LEED v5 is taking steps to align with the legislative movements and benefits of taking an enhanced lens on embodied carbon through the new Assess and Quantify Embodied Carbon prerequisite and Reduce Embodied Carbon credit—with some opportunities for clarification.

The revised LEEDv5 Assess and Quantify Embodied Carbon prerequisite in the Second Public Comment draft is intended to require all project teams to quantify the cradle-to-gate (modules A1 through A3) embodied carbon impacts of the structure, enclosure, and hardscape of a project, then “assess” the largest opportunities for reductions by identifying high-impact materials. With this requirement it seems USGBC is pushing to normalize embodied carbon conversations among integrated design teams. This is all well and good for scaling up adoption of embodied impact thinking, but anyone who has received comments on the Integrated Design credit knows that the subjective nature of the requirement to “describe how project-specific strategies were considered” leaves projects vulnerable to not achieving the prerequisite based on opinion.

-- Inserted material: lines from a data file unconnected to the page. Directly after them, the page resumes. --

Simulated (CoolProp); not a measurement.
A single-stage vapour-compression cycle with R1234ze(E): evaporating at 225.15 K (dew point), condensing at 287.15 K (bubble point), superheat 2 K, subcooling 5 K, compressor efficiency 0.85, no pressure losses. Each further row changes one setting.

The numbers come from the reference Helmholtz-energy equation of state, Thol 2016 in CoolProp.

The revised LEEDv5 Reduce Embodied Carbon credit in the Second Public Comment draft outlines four possible pathways to reduce embodied carbon emissions. The good news is that project teams may now pursue several pathways simultaneously to show reductions and achieve up to six possible points. Whole-building life-cycle assessment results must now include at minimum all six impact categories to achieve maximum credit, instead of being able to choose any three as seen in LEED v4.1. We are long past the point where any project should get points just by marking up EPDs—a system that causes major documentation headaches anyway. Pilot credit MRpc132, Procurement of Low-Carbon Construction Materials has graduated into a full option in LEED v5’s Reduce Embodied Carbon credit (Option 3).

We trust that the forthcoming LEED v5 reference guide will clarify whether the “top three sources of embodied carbon” refer to material assemblies or to individual products.

It’s interesting that LEED v5 has chosen not to include the full building in the prerequisite. Module D in particular, which covers recycling and recovery at end‐of‐life, is important for understanding the full scope of environmental impacts related to biogenic carbon in biobased materials like mass timber, as well as the recyclability of major impact materials like steel (and even concrete). Module D is currently optional for EPDs in the United States, but is required in the European Union under European Standard BS EN 15804. As mass timber becomes more popular, and focus on recycling structural materials grows, it will be important for LEED to keep up with industry standards as they continue to develop.

3. What baseline should we be comparing against?

A lot has been done to define material benchmarks (aka baseline) in the past several years. Industry-leading benchmarks from the U.S. Environmental  Protection Agencay (EPA) and Carbon Leadership Forum (CLF) allow buildings to use the same baseline for material comparison. This may confuse past commitments that self-define a baseline. However, efforts to define whole-building embodied carbon benchmarks and baselines is ongoing.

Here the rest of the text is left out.